The big, the old & the ugly: Unsung heroes who have led Gordon into Shute Shield decider

By Jon Geddes

“A BIG old ugly pack” has been instrumental in Gordon’s amazing late season revival which has resulted in the Highlanders lining up against Sydney University in Saturday’s Shute Shield grand final at Leichhardt Oval.

That description of the Highlanders’ forwards comes from one of their own, inspirational skipper and No.7 James Lough.

Midway through the premiership Gordon were languishing at the bottom end of the ladder and a finals appeared a distant pipedream.

A late season revival saw them scrape into seventh spot. In the finals series Gordon have subsequently beaten Warringah, Randwick and Norths in sudden death clashes to qualify for the premiership decider.

Laying the platform have been those eight men up front who stoked the engine by getting down and dirty in the scrums, mauls and lineouts.

“We’ve got a big, old ugly pack, there’s no other way to put it,” Lough told Rugby News.      

“When you look at them, they are old and they are hard and they know the job and a lot of them have been grand finalists.”

That Gordon pack was relentless in last Sunday’s convincing 23-13 win over arch-rivals Northern Suburbs in their preliminary final at Rat Park.

With University also boasting imposing forward power, the grand final will be another big test for Lough and his mates.

And for the Gordon captain, it is a case of bring it on.

“I can’t wait, we love giving it to Uni,” Lough said. “It will be a battle and a half and we are ready to go.”

Lough was justifiably delighted with last Sunday’s victory that now sees Gordon one win away from being crowned premiers.

“It’s an amazing feeling,” he said after the game. “I think we have turned it on and done the right things at the right time of the year.

“All week we had to stop hurting ourselves and consolidate and I think we did that well and executed where we needed to.

“We had a couple of injuries last week but the next man steps up and does the job.

 “I am proud of my boys.”

Lough said while the team has had better patches through the season, the win over Norths last Sunday was their best complete performance.

And he had some ominous words ahead of the grand final.

“The interesting thing is I really think we have a whole other step to go. We are on the way up, we haven’t actually reached our peak,” he said.


GORDON’S resurgence and masterminding the victory over Norths is a credit to the job done by their coach Brian Melrose in really challenging circumstances.

“It was a game where we had to play a certain way,” he said. “Losing both our centres meant we didn’t have the connection in attack.

“We knew we were going to have to play a grinding game, so we went to work on a basic plan and luckily enough we got there.” 

Melrose said his pack just had to lead the way against Norths as there was no alternative.

“You’ve got no idea, there were only three or four fit backs on the field and another three injured from last week,” he revealed. “Unfortunately we have spent that much time in stressful games and with injury but we found a way.”
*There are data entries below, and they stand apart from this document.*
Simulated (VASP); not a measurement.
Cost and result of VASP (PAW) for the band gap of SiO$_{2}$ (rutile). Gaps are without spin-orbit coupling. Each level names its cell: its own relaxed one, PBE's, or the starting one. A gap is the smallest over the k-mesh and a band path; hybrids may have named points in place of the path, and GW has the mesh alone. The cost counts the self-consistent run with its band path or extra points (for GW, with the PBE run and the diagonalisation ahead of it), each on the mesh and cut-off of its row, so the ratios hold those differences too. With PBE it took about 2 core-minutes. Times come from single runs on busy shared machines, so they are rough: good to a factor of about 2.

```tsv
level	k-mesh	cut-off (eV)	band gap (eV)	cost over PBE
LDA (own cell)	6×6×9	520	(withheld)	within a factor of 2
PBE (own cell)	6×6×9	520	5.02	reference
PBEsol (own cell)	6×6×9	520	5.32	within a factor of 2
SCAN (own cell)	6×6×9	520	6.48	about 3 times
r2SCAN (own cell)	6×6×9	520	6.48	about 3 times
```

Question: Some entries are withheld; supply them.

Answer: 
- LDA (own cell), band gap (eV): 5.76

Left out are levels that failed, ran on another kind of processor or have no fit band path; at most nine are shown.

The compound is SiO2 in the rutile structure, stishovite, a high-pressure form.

He said amongst the usual suspects, Barrie Karea stepped in at No.12 and did a great job defensively and was full of praise for halfback Harrison Goddard, who has been signed by the Waratahs.

“He was immense, in defence Harrison Goddard was amazing,” Melrose said.

Looking at the build-up to the grand final Melrose said: “We just have to stay calm, stay focussed. It’s only a six-day turnaround.

“We have just literally been taking it a day at a time, we’ll unpack the battle kit and that’s what we do.”

Looking at Gordon’s revival in the second half of the competition Melrose never lost faith that his team could make the grand final.

“Obviously we were in a bit of a hole but we never felt we were as bad as the results, we were only a few points away,” he said.

“When faced with a bit of adversity, it can help if you can get through it and makes you stronger.”

To put Gordon’s effort into perspective, the team was sitting in 10th spot on the ladder with eight rounds to go.  

“It’s been like 12 weeks walking on a tightrope,” Melrose said.